Coloring area between lines with matplotlib

Hello, everyone,

I’m currently at the Z-Scores mission of the statistics course and at some point we are asked to draw a kde plot to check whether the price of a house in a given sample is reasonable or not.

Dataquests asks us to plot a chart that looks a bit like this:

However, I wanted to highlight the area between the red and the yellow line, which describe the lower and the upper limit of the standard deviation.

I know i can fill the whole line under the KDE line with plt.fill_between(). I also know I can draw a polygon with plt.axvspan(). But I can’t find a way to fill the area under the KDE line, but restrict the shade to the part of the graphic between the red and yellow lines.

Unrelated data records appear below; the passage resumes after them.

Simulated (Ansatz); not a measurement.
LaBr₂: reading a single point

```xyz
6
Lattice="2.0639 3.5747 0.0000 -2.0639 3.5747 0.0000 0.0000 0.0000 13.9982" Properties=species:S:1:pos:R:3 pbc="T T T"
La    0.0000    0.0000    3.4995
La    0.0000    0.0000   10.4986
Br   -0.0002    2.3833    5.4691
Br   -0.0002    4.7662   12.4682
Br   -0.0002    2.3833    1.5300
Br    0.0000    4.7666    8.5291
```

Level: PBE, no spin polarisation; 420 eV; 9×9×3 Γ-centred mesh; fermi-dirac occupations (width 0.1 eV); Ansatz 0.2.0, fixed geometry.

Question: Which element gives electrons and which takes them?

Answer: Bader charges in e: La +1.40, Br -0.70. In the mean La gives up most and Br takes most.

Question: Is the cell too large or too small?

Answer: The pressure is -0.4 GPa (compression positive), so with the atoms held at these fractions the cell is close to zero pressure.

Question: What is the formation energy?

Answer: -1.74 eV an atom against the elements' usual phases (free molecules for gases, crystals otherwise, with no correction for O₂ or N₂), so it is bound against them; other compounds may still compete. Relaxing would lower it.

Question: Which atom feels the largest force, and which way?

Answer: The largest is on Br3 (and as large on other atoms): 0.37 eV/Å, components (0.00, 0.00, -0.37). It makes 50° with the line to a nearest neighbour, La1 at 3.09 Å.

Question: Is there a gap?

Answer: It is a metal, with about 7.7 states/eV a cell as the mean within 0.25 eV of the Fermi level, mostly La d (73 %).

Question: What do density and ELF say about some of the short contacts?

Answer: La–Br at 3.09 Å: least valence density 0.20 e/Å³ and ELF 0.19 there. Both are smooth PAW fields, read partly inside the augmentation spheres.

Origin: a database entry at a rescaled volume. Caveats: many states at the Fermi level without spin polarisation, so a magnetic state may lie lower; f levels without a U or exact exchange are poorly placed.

The furthest I got is the following plot:

Does anyone have any idea how to highlight the area under the curve ?

Thanks in advance.

1 Like

Hi @celioxf,

I tried to create a sample plot of what you described and here is how I made it:

import matplotlib.pyplot as plt
import numpy as np
import scipy.stats as stats
import math
mu = 0
variance = 1
sigma = math.sqrt(variance)
x = np.linspace(mu - 3*sigma, mu + 3*sigma, 100)
plt.plot(x, stats.norm.pdf(x, mu, sigma))
plt.axvline(-1, color='red')
plt.axvline(1, color='green')
plt.fill_between(x[(1 >= x) & (x >= -1)], 0, stats.norm.pdf(x[(1 >= x) & (x >= -1)], mu, sigma), color='grey', hatch='//', alpha=0.2)
plt.ylim([0, max(stats.norm.pdf(x, mu, sigma)) * 1.2])
plt.show()

image

I hope this will help you to figure that out. :slightly_smiling_face:

Best,
Sahil

1 Like

Hey, Sahil. Thank for the reply. It’s been quite some time, since I’ve posted it here, I didn’t expect to get an answer anymore. However, your code did give me some insight on how to filter the arrays to pass as the x and y arguments of the fill_between() function from matplotlib.

Finding the data for the arrays was tricky though and I had to search for help on stackoverflow.

Here is how I did it:

  1. Got the coordinates of the lines from the Axes object
  2. Transformed this into a DataFrame
  3. Filtered the DataFrame to find the coordinates I wanted
  4. Passed the arrays to the fill_between function.

In the end, it looked like this:

Finding the coordinates was the most difficult part and I’d like to use this opportunity to ask, if there is a neater way to do it. Also, while I’m happy enough with the plot as it is, I couldn’t get the shaded area to go all the way to the x-axis - maybe it has to do with the fact, that I’m using a kernel density plot and not a line plot like you did.

Thanks for the help again and send me reply if you can come up with a simpler way to get the x and y arrays for the function [edit to make it more explict, I mean the example.lines[0]get_data().

1 Like

Hi @celioxf, You can fix this issue by setting the y-axis limit as I did in my plot:

Best,
Sahil